With our shoes ankledeep in the same, that’s all there is to say about this.
The Tucum mountain belongs to the region of the Pico de Paraná – with 1800 meters Paraná’s highest – and allegedly offers a great view over the same.
Or so we were told by a couple on the way down who had spent the night on the mountain and woke up to a sunrise in the East and the full moon in the West.
By the time we reached the top of Tucum however, the Pico had firmly surrounded itself by clouds.
Maybe next time..
Turns out that the Morro do Anhangava is as close to Curitiba as the Morro do Canal and even easier to hike. As we were informed by the two rangers who sat by the parking lot, the fastest the entire hike has been done is 45 minutes.
With our almost 4 hours, we were very far from such a speed, also because there was no need to. What else was there to do on a sunny and moderately warm Saturday than to hike up, sit in the sunshine, chat with fellow hikers, enjoy the pick-nick and leisurely stroll down on the other side?
The Itupava trail is a historic path connecting the coast to the highlands of Paraná. For the best part of 200 years, right until 1873, it actually was the only one. Today, the traffic thunders along the highways and while a few hundred thousand Curitibanos choose to go this way to spend a long weekend on the beach, we picked the third of the three days to hike the old one.
The morning started early enough with a bus at 7:26 to the outskirts of the city Quatro Barras, and from there a taxi to the appropriately named Borda do Campo – the edge of the field. Or in our case: the forest.

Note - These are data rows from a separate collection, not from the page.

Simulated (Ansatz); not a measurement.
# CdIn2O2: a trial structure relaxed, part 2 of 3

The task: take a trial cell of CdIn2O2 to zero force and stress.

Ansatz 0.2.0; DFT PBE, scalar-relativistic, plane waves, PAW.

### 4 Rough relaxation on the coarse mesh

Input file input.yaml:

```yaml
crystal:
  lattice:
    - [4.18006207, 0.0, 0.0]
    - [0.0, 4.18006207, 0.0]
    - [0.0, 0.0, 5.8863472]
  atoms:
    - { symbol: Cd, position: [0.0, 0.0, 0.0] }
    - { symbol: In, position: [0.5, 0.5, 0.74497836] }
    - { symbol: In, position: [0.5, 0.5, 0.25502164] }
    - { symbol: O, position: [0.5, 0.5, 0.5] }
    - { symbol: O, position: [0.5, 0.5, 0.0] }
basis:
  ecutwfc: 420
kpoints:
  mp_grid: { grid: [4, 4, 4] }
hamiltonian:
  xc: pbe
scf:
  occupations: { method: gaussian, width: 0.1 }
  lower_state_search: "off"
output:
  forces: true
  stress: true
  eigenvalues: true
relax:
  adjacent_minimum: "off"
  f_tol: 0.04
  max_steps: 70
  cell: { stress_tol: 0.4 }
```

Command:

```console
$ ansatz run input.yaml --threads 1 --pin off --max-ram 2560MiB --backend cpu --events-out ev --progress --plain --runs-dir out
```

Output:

The hike started easy and we made good progress while hoping for the fog to dissipate. Which it did around the same time that the proper, historic trail started: Stones, carried and laid by slaves almost 400 years ago. Slavery has fortunately long gone but the stones remain, polished by thousands of feed, burst through by trees, disappearing in mud, and grown over by moss.
While the nature in these areas is fantastic – we saw toucans, lots of other birds, frogs and the trees are each an ecosystem on their own – the trail itself is not very enjoyable. As we found out the hard way, the slippery stones offer little to no stable ground to walk on and the steep, downhill parts of the hike became quickly dangerous.
Being forced to descend carefully, it took us much longer than expected to cover the 16 km distance before we finally hit the gravel road again. This left us with an optimistic 25 minutes and still 2 km uphill to cover to the Marumbi train station where we had to catch our ride home. I was as pleased as exhausted when we made it.
All in all, was it worth doing the Itupava trail? Yes. Would I do it again? No.
When googling for hikes around Curitiba – fazer trilha – one of the first I came across was the Morro do Canal. Morro meaning as much as hill or top. At 1370 meters high, it’s the last top of the Marumbi mountain chain; or in other words, the closest to Curitiba, being within a mere 45 minutes drive.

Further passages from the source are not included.